[Toolserver-l] Troubles with reading Articles

Sat Mar 25 21:38:51 UTC 2006

>> Currently, the best way to bulk-process article text is to read from an
>> XML dump. You can adopt the exiting importers to fit your purpose, code
>> is available in PHP, Java and C#, I believe.
>
> Well, I think this means that Stefan's team has to recode a lot. Pulling
> the titles and texts out of the XML dump is easy but you only get a new
> dump every 1 or 2 month. On the other hand XML is more robust while the
> database structure will change with every MediaWiki version - for
> instance I was not aware of the external text before.

XML dumps should be handled by the Wiki. Not only for the monthly dumps, but 
for the Special:Export, which also uses the same format. Queries done 
through it are supposed to be better for the server load as it only needs 
one query for getting many articles.

Well, you'd also need some kind of guessing about which articles will be 
queried after this to optimize it. Or you could get the asked article plus 
the next X pages on the DB that need http query.

Leo, you should also watch on that direction, as it is easier for the 
programmer to know the total amount of articles to be queried, not having to 
rely on the getting layer to guess the improvements.

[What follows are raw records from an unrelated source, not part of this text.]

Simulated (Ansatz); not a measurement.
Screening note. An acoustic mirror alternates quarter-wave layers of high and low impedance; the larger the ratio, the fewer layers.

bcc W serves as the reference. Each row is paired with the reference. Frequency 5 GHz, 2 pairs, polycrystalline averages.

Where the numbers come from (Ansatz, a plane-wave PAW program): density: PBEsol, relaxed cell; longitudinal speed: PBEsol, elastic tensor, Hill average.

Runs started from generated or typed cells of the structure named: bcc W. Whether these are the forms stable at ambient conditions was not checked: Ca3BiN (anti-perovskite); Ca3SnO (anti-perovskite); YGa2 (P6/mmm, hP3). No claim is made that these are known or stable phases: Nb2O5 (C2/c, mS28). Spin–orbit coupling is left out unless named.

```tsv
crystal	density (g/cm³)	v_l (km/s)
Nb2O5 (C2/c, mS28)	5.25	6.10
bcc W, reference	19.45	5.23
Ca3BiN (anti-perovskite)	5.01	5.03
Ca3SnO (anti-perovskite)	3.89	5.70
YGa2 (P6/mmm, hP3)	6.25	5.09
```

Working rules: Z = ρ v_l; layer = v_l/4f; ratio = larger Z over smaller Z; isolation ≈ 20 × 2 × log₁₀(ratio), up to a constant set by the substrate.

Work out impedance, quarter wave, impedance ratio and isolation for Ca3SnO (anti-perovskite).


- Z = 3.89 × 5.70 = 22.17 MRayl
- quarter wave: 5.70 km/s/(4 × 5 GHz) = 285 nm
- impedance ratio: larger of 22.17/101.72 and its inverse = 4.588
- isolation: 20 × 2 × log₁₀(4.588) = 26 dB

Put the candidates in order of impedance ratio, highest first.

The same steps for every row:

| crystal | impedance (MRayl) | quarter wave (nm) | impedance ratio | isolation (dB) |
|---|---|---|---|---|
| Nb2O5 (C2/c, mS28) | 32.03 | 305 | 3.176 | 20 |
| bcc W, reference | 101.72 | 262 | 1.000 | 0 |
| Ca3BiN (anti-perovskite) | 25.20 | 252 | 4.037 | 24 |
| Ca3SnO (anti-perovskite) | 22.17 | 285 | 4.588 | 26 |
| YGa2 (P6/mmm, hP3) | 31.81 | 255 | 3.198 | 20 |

Maybe you could have another parameter on the wikiproxy for the articles i 
want too, to make the wikiproxy aware of it?
The most accurate way would be to have the layer acting asyncronously, so it 
would get a query and not really do it through http unless a) a parameter 
'notwait' is set; b) the query queue is X long; c) it's Y seconds old (a 
wait timeout). Then it solves all the queries at the same time. However, it 
makes more difficult the client part, as client programs tend to use a 
ask-process-ask-process-loop